It only took me about 12 hours to finally get it, but I managed to work out a sort and merge algorithm without copying values. I just want to jump up and down to be honest.

I'll hold off on posting the code if you don't want me to spoil it for you, but once you get the hang of merging properly, the sort function is almost as easy. A few extra variables, one less list to manage, but essentially the same thing. You have one extra loop as well.

Good luck man. I'm rooting for you. And thanks again for those nifty functions.
I'm quite stoked too!

My merge_sort function is also working.
No copying of nodes, just changing links. My algorithm does use some auxiliary node*'s, but no auxiliary nodes. This was the goal.

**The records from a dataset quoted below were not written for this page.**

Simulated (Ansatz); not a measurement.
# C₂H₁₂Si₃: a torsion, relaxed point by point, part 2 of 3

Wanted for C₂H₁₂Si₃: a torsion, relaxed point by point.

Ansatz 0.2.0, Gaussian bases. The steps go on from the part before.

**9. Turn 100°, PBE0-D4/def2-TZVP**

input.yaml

Glad you got yours. Will look forward to comparing functions.
I need to test mine much more. I'll post it when I'm confident it works right.
I was goofing both the split (failing to assign prev pointers properly) and the merge (doing some kind of weird push from the middle, instead of a straight push_back operation).

You're welcome for those nifty functions. They appear to work as desired. I was concerned that I was building a bomb with those things.

I'm kinda fascinated with what can be done with node class member functions here.
Last edited on
Ah you did the top down method, I used the bottom up method. Essentially, I started with each node, I'm assuming you started with halves to compare.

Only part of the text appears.